LightGBM on Windows: Visual Studio vs MinGW (gcc), R with Visual Studio

Laurae
Data Science & Design
4 min readJun 10, 2017

Thinking on using LightGBM on Windows? You know you are given two hard choices: Visual Studio or MinGW (gcc).

Visual Studio 2017 is alone a whooping 2GB, excluding external dependencies.

But everyone knows Visual Studio is a pain to install. Even the Microsoft Build toolset does not alleviate the pain of having a large download to do before even being able to compile something.

Even though the installation is about 2GB for Visual Studio 2017 (because you may want the GUI to test R/Python integration after all), it is significantly better than the previous 8GB for Visual Studio 2015!

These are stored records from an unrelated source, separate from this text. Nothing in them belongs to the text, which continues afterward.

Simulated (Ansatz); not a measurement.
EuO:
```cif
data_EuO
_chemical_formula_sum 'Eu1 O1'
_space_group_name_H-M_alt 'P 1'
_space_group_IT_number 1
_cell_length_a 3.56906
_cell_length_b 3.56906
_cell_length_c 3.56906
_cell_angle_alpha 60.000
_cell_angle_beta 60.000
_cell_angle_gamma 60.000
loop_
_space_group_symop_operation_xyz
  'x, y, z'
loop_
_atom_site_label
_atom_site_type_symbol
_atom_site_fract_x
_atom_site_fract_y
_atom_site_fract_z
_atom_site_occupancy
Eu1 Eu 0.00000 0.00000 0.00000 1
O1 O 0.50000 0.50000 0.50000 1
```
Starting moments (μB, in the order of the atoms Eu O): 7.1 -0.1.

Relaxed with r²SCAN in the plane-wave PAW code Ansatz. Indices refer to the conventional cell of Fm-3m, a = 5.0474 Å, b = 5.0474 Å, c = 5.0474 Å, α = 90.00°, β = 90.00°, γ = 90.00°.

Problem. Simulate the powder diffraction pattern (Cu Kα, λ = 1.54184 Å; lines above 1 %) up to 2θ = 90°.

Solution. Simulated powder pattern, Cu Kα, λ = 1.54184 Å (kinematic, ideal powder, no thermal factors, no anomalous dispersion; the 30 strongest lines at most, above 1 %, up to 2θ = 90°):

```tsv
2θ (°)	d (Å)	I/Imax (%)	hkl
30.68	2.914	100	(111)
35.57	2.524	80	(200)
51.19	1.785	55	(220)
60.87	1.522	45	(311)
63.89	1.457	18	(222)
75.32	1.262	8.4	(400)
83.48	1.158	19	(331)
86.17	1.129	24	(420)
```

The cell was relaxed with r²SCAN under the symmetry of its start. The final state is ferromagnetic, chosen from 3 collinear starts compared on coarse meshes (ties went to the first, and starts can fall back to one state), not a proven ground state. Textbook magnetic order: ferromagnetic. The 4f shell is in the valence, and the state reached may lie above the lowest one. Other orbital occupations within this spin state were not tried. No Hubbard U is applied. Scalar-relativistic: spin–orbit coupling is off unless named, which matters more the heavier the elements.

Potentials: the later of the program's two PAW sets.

Meanwhile, with MinGW (x86_64-posix-seh, aka 64-bit + posix threads + seh debug), a simple 50MB file to download and extract eases the life!

MinGW x86_64-posix-seh is big? Think again.

But are you losing something when using MinGW and going the “easy way”? This is what we are going to check (quickly)…

What is sparking the need to check for Visual Studio vs MinGW?

I think you will understand visually, there is no need to explain.

MinGW/gcc (left) vs Visual Studio (right): CPU usage different under the same settings, but with only a difference: the compiler?

It becomes obvious from this comparison picture that we have a major issue with MinGW/gcc: the CPUs are not busy enough on large datasets, while Visual Studio maintains all cores busy!

Some benchmark comparisons of Visual Studio and MinGW

You can find all detailed benchmarks on the following links:

Laptop benchmark (2 physical cores)

My main laptop has a i7–4600U CPU with 16GB RAM. We can check very quickly its performance on Bosch dataset (1M observation and 1K features dataset), which fits nicely in our RAM.

We are testing LightGBM under the following scenarii:

  • Visual Studio 2017 on CLI (master)
  • MinGW 7.1 on R (master and v2.0)
  • MinGW 7.1 on CLI (master and v2.0)

Unexpectedly, Visual Studio is slower than MinGW. For small number of threads, it seems MinGW is better (even with R callback and processing overhead) than Visual Studio.

When comparing CLIs (Visual Studio and MinGW), the difference is a well-sized 5%.

R overhead is approximately 3% of the computation time.

Server benchmark (20 physical cores)

My main server has a Dual Xeon Ivy Bridge (Quanta Freedom) with 80GB RAM allocated to a virtual machine. Performance checkup is done again on Bosch dataset.

We notice quickly the more threads we throw, the more performance we have. The difference is so heavy that it reaches:

  • 15% worse for not using hyperthreaded cores
  • Up to 40% worse for using MinGW and not hyperthreaded cores instead of Visual Studio with hyperthreaded cores

It is obvious who is the winner here: Visual Studio.

Versus xgboost?

Just for eyes obviously, using my laptop with 2 physical cores (4 threads):

xgboost (fast histogram) has bridged the performance gap with LightGBM. They are only 5% apart in this case.

Conclusion

A quick conclusion could be the following:

Windows users should use MinGW for LightGBM when they are using low-end machines, such as laptops with 2 cores only. When reaching more cores (like 4 physical cores), it is recommended to use Visual Studio to reach maximum performance.

This is the reason the pull request “Compile R package by custom tool chain” is existing: if you have a high performance tool, then make sure you are using that high performance at its fullest! It means in our case: compile with Visual Studio, but use in R.

“I have no idea what I’m doing” meme

Apparently, it also eases the installation, especially for Mac OS users.

If you do not know what are you doing, use Visual Studio.

This is as simple as doing a simple math addition: setup your PATH environment variable correctly!

--

--